Going ballistic to pin down Majorana particles

13 Feb 2018 Lauren McKenzie-Sell 
Majorana measurement team
Majorana measurement team

Almost six years ago, Leo Kouwenhoven’s research team glimpsed a particle that is both matter and antimatter, for the first time since it was theoretically predicted in 1937 by Ettore Majorana. Now, thanks to their improved fabrication process, the same collaboration of groups from Delft University of Technology and Eindhoven University of Technology has confirmed their measurements did find the elusive Majorana particle. Their work, published in Nature Nanotechnology, brings Majoranas one step closer to use as robust quantum bits in powerful quantum computers.

The Majoranas with potential for quantum computing are not stand-alone particles, but “quasiparticles” – emerging in special combinations of materials. The Netherlands-based collaboration specializes in combining a semiconductor nanowire with a superconducting film, by partially wrapping a nanowire section with the film to induce an exotic form of superconductivity.

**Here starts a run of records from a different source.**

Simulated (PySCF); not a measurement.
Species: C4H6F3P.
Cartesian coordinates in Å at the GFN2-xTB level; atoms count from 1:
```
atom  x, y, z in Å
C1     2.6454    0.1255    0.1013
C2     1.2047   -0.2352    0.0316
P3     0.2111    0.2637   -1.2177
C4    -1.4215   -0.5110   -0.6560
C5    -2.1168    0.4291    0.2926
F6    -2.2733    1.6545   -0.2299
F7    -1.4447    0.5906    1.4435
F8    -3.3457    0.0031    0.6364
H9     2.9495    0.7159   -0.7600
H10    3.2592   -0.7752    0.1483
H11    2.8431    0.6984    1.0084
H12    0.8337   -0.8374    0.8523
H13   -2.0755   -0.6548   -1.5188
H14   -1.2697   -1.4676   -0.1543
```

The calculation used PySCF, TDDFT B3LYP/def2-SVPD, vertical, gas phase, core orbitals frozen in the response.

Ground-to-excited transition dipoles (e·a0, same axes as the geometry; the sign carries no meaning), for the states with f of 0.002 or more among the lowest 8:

By making an atomically smooth nanowire-superconductor interface, the team reduced electron collisions down to the ‘ballistic’ regime, where electrons can travel the length of the nanowire without scattering. This ideal transport regime maximizes the connection between, and signal of, the Majorana particles at the two nanowire ends. It cleared the way for scientists to exclude alternative explanations for the Majorana signal, which, in their previous nanowire experiment, could have come from the unwanted scattering or disorder.

The signal of an elusive particle

The Majorana particles’ signal lies at the very centre of an energy range usually forbidden for quasiparticles in a superconductor, at the so-called “zero energy”. The zero-energy Majorana can only emerge when the researchers switch on exotic superconductivity in the nanowire, producing the Majorana signature: a “zero-bias peak”. This is exactly the signal the team measured. They then checked the peak occurred at magnetic field strengths and directions predicted by theory, and that it had the characteristic robustness that makes Majoranas so attractive for storing quantum information. Finally, they had collected enough evidence to confirm their glimpsed Majorana a reality, as paper co-author Jouri Bommer concluded: “With our improved Majorana measurements, we can be absolutely certain that the zero-bias peak means that we have actually found Majoranas.”

It looks like a Majorana particle… now can it act like one?

Eighty years on from their theoretical prediction, the dialogue between experiment and theory is what makes Majorana particles an exciting quest for physicists. Even before publication, pioneering theoreticians in the USA were already supporting these new experimental discoveries.

The ultimate test, however, will be when Majoranas are not just found, but used as protected quantum information states. Harnessing and manipulating these exotic particles will require more complex devices, but the Eindhoven Technical University collaborators are already creating nanowire networks that might be the key. The reward would be a quantum leap on the roadmap towards topological quantum computing.